Review of Charles Murray book

by Andrew Gelman on April 19, 2012 · 3 comments

in General Politics

Bo and Ben Winegard have some thoughtful reactions to the controversial new book, “Coming Apart: The State of White America, 1960-2010.” The Winegards agree with me that Murray makes a mistake on focusing on upper-class liberals and not considering upper-class conservatives as well. (They include one of our Red State Blue State graphs to make the point.) But the review is not purely critical; it concludes: “Murray’s narrative is true enough to merit reflection. And, for whatever the flaws, the book is a serious attempt to grapple with a potentially urgent problem, and for that we should be thankful.”
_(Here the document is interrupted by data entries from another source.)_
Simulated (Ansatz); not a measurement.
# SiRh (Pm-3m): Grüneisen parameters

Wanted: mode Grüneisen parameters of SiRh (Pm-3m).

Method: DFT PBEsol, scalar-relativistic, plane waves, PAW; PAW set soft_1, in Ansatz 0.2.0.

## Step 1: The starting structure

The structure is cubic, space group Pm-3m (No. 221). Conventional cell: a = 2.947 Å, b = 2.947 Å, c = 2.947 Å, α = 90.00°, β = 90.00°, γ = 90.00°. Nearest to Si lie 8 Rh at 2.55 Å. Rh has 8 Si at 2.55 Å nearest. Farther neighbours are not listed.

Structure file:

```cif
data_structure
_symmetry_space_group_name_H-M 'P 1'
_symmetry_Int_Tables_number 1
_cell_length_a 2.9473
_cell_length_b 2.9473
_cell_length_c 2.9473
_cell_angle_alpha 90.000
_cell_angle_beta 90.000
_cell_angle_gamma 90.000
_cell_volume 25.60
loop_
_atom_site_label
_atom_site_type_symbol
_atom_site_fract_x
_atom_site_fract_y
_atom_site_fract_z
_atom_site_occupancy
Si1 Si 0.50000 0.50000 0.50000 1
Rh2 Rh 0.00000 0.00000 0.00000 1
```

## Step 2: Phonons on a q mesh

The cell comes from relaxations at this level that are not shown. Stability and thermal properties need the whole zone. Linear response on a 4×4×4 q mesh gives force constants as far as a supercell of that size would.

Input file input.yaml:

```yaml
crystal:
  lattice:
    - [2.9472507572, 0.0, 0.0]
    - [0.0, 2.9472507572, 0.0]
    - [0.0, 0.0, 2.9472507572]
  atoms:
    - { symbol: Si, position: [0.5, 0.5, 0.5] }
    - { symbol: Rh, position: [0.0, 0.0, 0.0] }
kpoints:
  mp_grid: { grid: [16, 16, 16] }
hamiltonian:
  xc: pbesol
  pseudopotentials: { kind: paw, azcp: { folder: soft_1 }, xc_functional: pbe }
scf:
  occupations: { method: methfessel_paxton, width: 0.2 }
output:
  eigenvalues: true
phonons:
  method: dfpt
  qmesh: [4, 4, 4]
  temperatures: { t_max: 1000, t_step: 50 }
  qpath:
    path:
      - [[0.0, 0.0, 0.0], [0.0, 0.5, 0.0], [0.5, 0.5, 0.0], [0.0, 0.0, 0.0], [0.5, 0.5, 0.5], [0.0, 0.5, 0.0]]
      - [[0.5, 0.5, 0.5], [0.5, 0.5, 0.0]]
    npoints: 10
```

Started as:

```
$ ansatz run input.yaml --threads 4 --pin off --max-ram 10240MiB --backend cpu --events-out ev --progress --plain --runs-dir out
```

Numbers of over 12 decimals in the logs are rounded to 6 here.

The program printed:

My thoughts on Murray’s book are here.

{ 3 comments }

E April 20, 2012 at 12:09 am

This looks interesting, and I’m sure I’ll have more questions after I read it, but what’s up with the weird “super-elegant” fonts? Is this some sort of evo-psych/graphic arts design mash-up?

Adam April 20, 2012 at 1:42 pm

The review does a good job early on of exposing the essential intellectual bankruptcy of the right’s long-standing redefinition of “elite” according to choice of beverages, salad greens, and preferred exercise methods, rather than by power and resources.

Wonks Anonymous April 20, 2012 at 3:41 pm

When they got to the part about declining labor force participation I thought they would discuss Murray’s claim that economics doesn’t explain things, pointing to the 90s boom. But while others like Yglesias have confirmed that male labor participation did continue to decline during that time, I’ve heard others claim Murray is wrong about marriage rates declining at that time.

That was enough to make me disappointed with the review, but I suppose coming at it linked via a poli-sci blog I expected poli-sci wonkery and they’re just evolutionary psychologists. But then on the other hand there was no discussion of the effect on male-female relations of more widely available birth control, the large entrance of females into the labor force, changing divorce laws etc. I think evolutionary psychologists should grasp the importance of such things!